On Sat, 09 Jul 2011 10:44:45 +0200
Bastien <address@hidden> wrote:

> > http://www.kernel.org/pub/software/scm/git/docs/howto/maintain-git.txt  
> Nice read, thanks.
> I guess the relevance of such a development model mainly depends on
> how many developers are trying to collaborate, and at what pace.
> Let's see if a problem emerges from our current development model, and
> how to fix it then.

Of course. :)

A model based on Junio's notes just came to my mind and I thought maybe
I should share it just so that it stays in the archive for the future.

So far I think we can break down the development of org into certain
feature enhancements or new features and bug fixes. So maybe there
could be topic branches based on master for the various features
(lists, babel, latex export, odt export, any future attempt at code
refactoring and so on) and a bugfix branch based on maint.

Since usually a small set of devs work on each feature, it might be
easier to collaborate and be more adventurous (since its not a change
to master) during development. Also this would mean people interested
in a specific feature could simply pull in the HEAD of these branches
from time to time. And once the feature devs think the enhancements are
relatively stable, you could pull it into master (a simple two way

Now since the bugfix branch is based on maint, it will be a lot easier
to release critical fixes and could be merged into all branches (any
topic branch or master). This will let you release point releases very
easily (just fast-forward maint and tag). Master could host
documentation or other non-critical bug fixes.

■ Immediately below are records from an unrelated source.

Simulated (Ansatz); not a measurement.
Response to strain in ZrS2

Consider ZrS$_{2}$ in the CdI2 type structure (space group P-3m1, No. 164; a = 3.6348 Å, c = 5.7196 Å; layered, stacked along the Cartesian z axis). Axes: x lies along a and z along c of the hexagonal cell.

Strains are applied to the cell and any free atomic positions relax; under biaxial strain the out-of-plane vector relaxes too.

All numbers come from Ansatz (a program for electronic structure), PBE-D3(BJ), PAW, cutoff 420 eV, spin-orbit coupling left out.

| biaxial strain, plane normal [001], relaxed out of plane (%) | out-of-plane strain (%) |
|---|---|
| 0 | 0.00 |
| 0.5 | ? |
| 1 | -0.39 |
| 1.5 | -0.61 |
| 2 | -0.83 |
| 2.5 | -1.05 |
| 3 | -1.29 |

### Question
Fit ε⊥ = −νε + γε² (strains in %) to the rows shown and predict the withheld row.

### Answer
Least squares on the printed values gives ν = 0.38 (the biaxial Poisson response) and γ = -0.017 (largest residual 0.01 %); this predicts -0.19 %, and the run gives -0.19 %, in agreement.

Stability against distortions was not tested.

For major releases you would need to do a few three-way merges (i.e.
pulling several topic branches into master or pulling the bugfix branch
into master) and finally make a commit changing the release tags and
version strings and merge into maint and tag it as release_<n+1>. Then
the bugfix branch could be fast-forwarded to the new release and the
process can start over again.

To summarise, the above is solely based on merges and no need for
tracking down individual commits (unless something goes wrong of
course :-p). This makes full use of git's capability of three way
merges and hopefully simplifies a lot of the maintainer tasks. :)

PS: On the downside this does imply you would have to understand the
various merge strategies git uses very well. :-p


Open source is the future. It sets us free.